N.C. recycling program returns oyster shells to the coast

mmcmullen@newsobserver.comJanuary 24, 2013 


Sabrina Varnum, coordinator for the N.C. Oyster Shell Recycling program, left, and N.C. State videographer Jeff Robinson make an educational video atop a heap of more than 10,000 bushels of oyster shells at the Wake County landfill in Apex. The shells are collected from area restaurants and oyster bars and returned to the coast, where they are strategically dumped in the water to provide habitat for future generations of oysters.

TRAVIS LONG — tlong@newsobserver.com Buy Photo

  • To recycle your shells Durham, Johnston, Orange and Wake counties all provide drop-off centers where the public can take empty, clean oyster shells for recycling. For more information, visit the N.C. Division of Marine Fisheries’ Oyster Shell Recycling Program at portal.ncdenr.org/web/mf/oyster-shell-recycling-program

— If you shuck it, don’t chuck it.

That’s the message the N.C. Division of Marine Fisheries’ Oyster Shell Recycling Program hopes to spread with a new video it is creating to teach people how to properly dispose of oyster shells – and why.
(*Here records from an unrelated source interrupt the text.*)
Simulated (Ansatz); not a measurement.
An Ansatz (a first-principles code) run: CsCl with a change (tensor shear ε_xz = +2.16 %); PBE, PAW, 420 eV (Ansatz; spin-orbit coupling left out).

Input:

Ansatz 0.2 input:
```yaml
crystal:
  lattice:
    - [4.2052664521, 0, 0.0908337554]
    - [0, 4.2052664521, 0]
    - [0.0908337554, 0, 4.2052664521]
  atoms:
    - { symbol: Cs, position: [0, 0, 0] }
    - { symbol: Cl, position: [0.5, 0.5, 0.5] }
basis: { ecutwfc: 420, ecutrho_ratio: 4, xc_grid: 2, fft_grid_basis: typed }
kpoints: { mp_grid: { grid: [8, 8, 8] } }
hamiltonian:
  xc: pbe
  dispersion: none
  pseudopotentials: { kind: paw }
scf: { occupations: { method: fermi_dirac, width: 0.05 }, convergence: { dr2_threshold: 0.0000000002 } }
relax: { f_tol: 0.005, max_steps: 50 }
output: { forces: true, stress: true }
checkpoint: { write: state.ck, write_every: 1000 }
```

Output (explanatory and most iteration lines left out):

The state program, which started in 2003, helps restaurants and individuals recycle their shells, which have been banned from landfills since 2010, and uses them to create oyster habitats in North Carolina coastal waters.

Program coordinator Sabrina Varnam hopes the new video featuring scientists, restaurateurs and fishermen will help get the message out to more oyster eaters.

On Thursday, a videographer filmed as Varnam climbed atop a pile of more than 10,000 bushels of shells – 275 tons worth – at the South Wake County Landfill, where shells collected in the county are stored.

The shells, the largest pile the program has ever collected, were loaded into three county dump trucks and will be transported to Morris Landing in Onslow County and Morehead City. From there, the shells will be loaded onto barges and dumped into the waters along the central and southern coast of North Carolina.

Since 2003, the state program has collected 185,000 bushels of shells, enough to cover 38 acres, to create new habitats for oysters in North Carolina waters. The process, called cultch planting, creates oyster reefs, the places where shellfish grow and reproduce.

An individual oyster produces millions of eggs each year, which attach themselves to a solid object, such as another oyster shell, and grow to full size in 2 to 3 years. The recycled shells “provide a natural substrate for the baby oysters to grow on,” Varnam said.

The program got a slow start, just 711 bushels in its first year. Last year, it collected 24,597 bushels, a little over half from restaurants and the rest from individuals.

The Oyster Shell Recycling Program came to Wake County in 2007, when the environmental services department began working with 42nd Street Oyster Bar in Raleigh and Tony’s Bourbon Street Oyster Bar in Cary to collect their shells. That first year, the program collected 3,016 bushels of oyster shells from two restaurants.

Since 2007, three other Wake County restaurants have joined the program: Sullivan’s Steakhouse in Raleigh, and Shuck ’Em Shack and Mayflower in Garner. In 2012, these five restaurants recycled 5,026 bushels of shells.

Wake County leads the state in oyster shell recycling, and about half of the shells, an average of 2,500 bushels a year, come from the 42nd Street Oyster Bar.

Brad Hurley, the restaurant’s owner, thinks the program indirectly helps his business because the recycled shells provide more places for oysters to mate, leading to larger populations, which is also good for the environment.

“A bigger oyster population means healthier water,” Hurley said, because oysters can filter up to 50 gallons of ocean water a day.

In 2009, Wake County also began collecting oyster shells at 11 of its trash and recycling drop-off centers, where people brought 669 bushels of oyster shells in 2012. Durham, Orange and Johnston counties also collect oyster shells for recycling.

The recycling program’s 20-minute video will be made available to community groups and schools. Varnam hopes they inspire more people to recycle their shells.

“Whether you love to eat oysters, you are a commercial or recreational fisherman, a seafood dealer, a restaurant owner who serves oysters or if you are concerned with water quality and shoreline erosion, this program affects you on several significant levels,” Varnam said. “Everyone benefits by having a healthy oyster population.”